NEED TO MEET Cédric Teissier, General Counsel, Triago

The flow of money back and forth over the Atlantic into PE coffers appears to be slowing.

European fund sponsors, for one, are backing away from American investors due to fears about the Dodd-Frank financial reform law, said Cédric Teissier, the new general counsel at the Paris-based placement agent Triago. “We had a couple of GPs say to us, ‘I don’t want any U.S. investors now. I want to see how Dodd-Frank plays out.'”

Dodd-Frank’s “foreign private adviser exemption” limits non-U.S. sponsors to managing less than $25 million from fewer than 15 U.S. investors if they want to avoid registration with the U.S. Securities and Exchange Commission. Triago has estimated that registration could cost non-U.S. sponsors $300,000 to $400,000 a year in compliance expenses.

But there is an out for foreign sponsors that don’t have an office in the United States, called the “limited private fund exemption.” Such firms can raise unlimited funds here, provided they follow a few notification and recordkeeping requirements, Teissier said.

“Most foreign GPs are not very educated about U.S. regulations,” he said. “They looked at the quote-unquote ‘foreign’ exemption, realized they were probably not going to fall under it and got scared, not realizing there was this other exemption they could use.”

Teissier estimated that close to 40 percent of European sponsors have U.S. investors.

The same kind of regulatory deterrence is also taking hold in the opposite direction, he said. The Alternative Investment Fund Managers Directive, approved by the European Union parliament in November as its response to the financial crisis, will require U.S. fund managers to register and obtain a “passport” to raise money in the Continent, he said.
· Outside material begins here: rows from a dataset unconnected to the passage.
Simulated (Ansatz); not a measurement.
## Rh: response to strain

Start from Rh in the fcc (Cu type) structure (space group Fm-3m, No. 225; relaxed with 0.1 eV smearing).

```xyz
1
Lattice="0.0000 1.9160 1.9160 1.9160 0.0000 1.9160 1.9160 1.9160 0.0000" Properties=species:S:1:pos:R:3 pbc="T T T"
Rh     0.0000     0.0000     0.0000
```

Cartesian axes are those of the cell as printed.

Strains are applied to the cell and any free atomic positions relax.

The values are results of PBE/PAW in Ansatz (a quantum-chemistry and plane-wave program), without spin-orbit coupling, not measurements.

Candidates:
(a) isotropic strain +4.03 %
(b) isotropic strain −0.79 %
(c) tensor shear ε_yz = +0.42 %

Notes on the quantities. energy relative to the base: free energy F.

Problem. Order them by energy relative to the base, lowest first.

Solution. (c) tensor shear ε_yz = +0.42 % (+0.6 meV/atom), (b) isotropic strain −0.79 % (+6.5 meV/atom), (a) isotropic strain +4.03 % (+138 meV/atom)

Although the restrictions of the AIFM are not as stringent as draft proposals had been, both it and Dodd-Frank are likely to discourage private equity sponsors from raising money across national borders, effectively limiting investors to investing domestically, Teissier said. “It’s ironic to see this momentum at a time when money is supposed to be flowing internationally without boundaries.”

The new regulations are likely to complicate life for Triago, which receives some 40 percent of its mandates each from the United States and from Europe, with 12 percent from the Middle East and 8 percent from Asia.